This little thought game was in stark contrast to her inspiringly brave fight and hopeful thoughts of heaven. It’s occurred to me recently that this game is likely driven by a lurking anxiety that we all have, no matter how hopeful and brave we are: we want to be remembered after we’re gone.
For those of us left behind, we know that it’s impossible to not remember Dana in any gathering that she would have been a part of. Her laughs, her smiles, her love of the moment, her cut-to-the-chase sense that took conversations to meaningful levels. But I guess at year four I do begin to think about Dana’s lasting legacy more than I have before. So, maybe sometime today, or sometime soon, take a moment to pause, think, reflect, remember.
Now to my second thought.
But first, a side note that is either random coincidence or something more divine. Here I am writing this post and using the 4-year high school career to describe a time period while also writing about the act of remembering. As I type, there is a TV show on in the background, The Sing-Off, an a cappella group singing competition. A group just gave a butt-kicking rendition of the song “Don’t You Forget About Me,” which comes from the high-school based movie, “The Breakfast Club.” Really?? I’m going with something more divine. I can’t make this stuff up!

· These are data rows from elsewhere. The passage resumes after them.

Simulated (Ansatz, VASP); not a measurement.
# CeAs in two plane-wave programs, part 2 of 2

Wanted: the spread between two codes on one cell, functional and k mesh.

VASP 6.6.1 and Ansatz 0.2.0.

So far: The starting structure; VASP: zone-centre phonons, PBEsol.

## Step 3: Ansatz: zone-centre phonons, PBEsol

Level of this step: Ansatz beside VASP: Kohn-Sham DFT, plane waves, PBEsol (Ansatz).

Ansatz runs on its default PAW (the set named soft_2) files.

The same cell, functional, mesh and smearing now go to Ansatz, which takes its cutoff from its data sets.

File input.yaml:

Now to my second thought, for real.
When I posted my last blog entry (Elk Envy), I had a funny sense that folks could be thinking, “Why, after finding new love and being happily married, is Barry still writing about something painful and sad?” Frankly, I have even found myself thinking the same thing. It’s a logical, natural question.
Here’s my answer (so far): While I was journeying through the epicenter of pain and sadness I experienced things I would not have otherwise experienced. I saw God in ways I would not have otherwise seen. And I feel that I am in a unique position to say, despite the pain and sadness, that God is still good. While in my darkest, fear-filled hours, God mercifully made His presence known. He didn’t have to do that. He could have let me rely on belief and trust and faith. God has shown us in His Word that He is with us no matter what. God could have said, “Well, you’ve’ been telling people to know and trust God’s Word, let’s see how you do.” But He didn’t stay quiet. God poked His finger through the thin veil between here and There. He did it many times. I feel a bit of a psalmist’s calling in that I have experienced God’s tender mercies and I want, even need, to tell about it.
These pokes through the thin veil, or “God stamps” as we’ve come to call them, at times came fast and furious. Some, like the elk story of the previous post, have taken a few months, or years, to come to full fruition. But they need to be shared. I definitely have not been the best steward of this testimony, a point at which I feel fairly convicted.
Thank you for observing this journey with me—for your encouragement, for your prayers, for your support. Thank you for your patience as I figure out the best way to share of God’s tender mercies from past loss, as I also grow in deep, new love with Jessica (which is a merciful journey in itself!).
The veil is thin. God is near. His mercies are generous.